Consider the Sparrow: A story of Love by Bessie Mathias ISBN 1-88477893-3, perfect bound 332 pages. Published by Old Mountain Press. To order send check or money order for $7.95 plus $3.00 P&H to Helen M. Miles,  Five Miles Farm, 24190 Breezy Point Road, Onancock, VA 23417.  E-mail: k_miles at conknet.com


This book was the long-held dream of my deceased mother, Bessie Mathias. As the Editor and her daughter, I would like to dedicate this story of love to my parents, Bessie and Allison Mathias. I hope that you can see in the story how my parents, as Anthony and Jennifer, exemplified for me the timeless values portrayed in this tale of their lives and courtship.
Hellen Mathias Miles

     Consider the Sparrow: A Story of Love is a novel by Bessie Mathias, who, shortly before she died in 1976, finished writing the story of her life. Her daughter, Helen Mathias Miles, inherited the manuscript and has fulfilled her mother’s dream of publishing her life’s story. The story is based on the real lives of Bessie Mathias’s family, who lived near a small town in Cataraugus County in upstate New York. It takes place at the end of the nineteenth century when sins and virtues were clear, and hardships taken as a matter of course. The main characters in Part I are Wayne and Daphne (the author’s parents) who fall in love and experience the joys and trials of life on a farm in the 1890's. Nora, who has long secretly cared for Wayne, realizes her dream has been shattered as Wayne has chosen Daphne. Yet, her hopes are rekindled when, after the birth of her third child, Daphne succumbs to a fever. Part I ends as Wayne is faced with having to abandon this third child, Jessie (the author), to the care of a neighboring farm family, to leave with Nora and his other two children to find work in another part of the state. 

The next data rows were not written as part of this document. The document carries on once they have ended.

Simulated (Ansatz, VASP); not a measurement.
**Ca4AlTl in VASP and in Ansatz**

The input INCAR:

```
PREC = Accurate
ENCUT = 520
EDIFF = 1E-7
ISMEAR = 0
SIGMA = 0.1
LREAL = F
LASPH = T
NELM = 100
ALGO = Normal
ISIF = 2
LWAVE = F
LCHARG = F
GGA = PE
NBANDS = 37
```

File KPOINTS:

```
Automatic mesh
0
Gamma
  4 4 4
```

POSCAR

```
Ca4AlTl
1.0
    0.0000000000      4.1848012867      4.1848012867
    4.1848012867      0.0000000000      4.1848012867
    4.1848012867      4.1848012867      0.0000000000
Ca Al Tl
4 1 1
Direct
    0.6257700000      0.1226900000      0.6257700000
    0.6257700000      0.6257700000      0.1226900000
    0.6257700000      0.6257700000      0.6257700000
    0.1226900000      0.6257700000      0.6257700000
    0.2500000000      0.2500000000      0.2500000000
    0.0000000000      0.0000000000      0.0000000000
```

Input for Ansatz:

 Part II describes the trials and coming of age of orphan Jessie, renamed Jennifer,  as she overcomes a crippling attack of polio and the wrath of a harsh and resentful adoptive mother, to blossom into a spirited and lovely young woman. She is touched by grace throughout her life as she, with the love of her adoptive father, PaJay, and aid from a secret benefactor, discovers her lost family and meets Anthony, also an orphan and the man of her dreams. 
     Consider the Sparrow tells of a time when life, though harsh, was marked by small joys, simple pleasures, and well-defined virtues. This story perhaps reflects the author’s remembrance of a time and place in ways that soften reality, and as such, may appear to some as idealized. Yet, it is told with such innocence and love, that it cannot be easily dismissed, nor readily forgotten.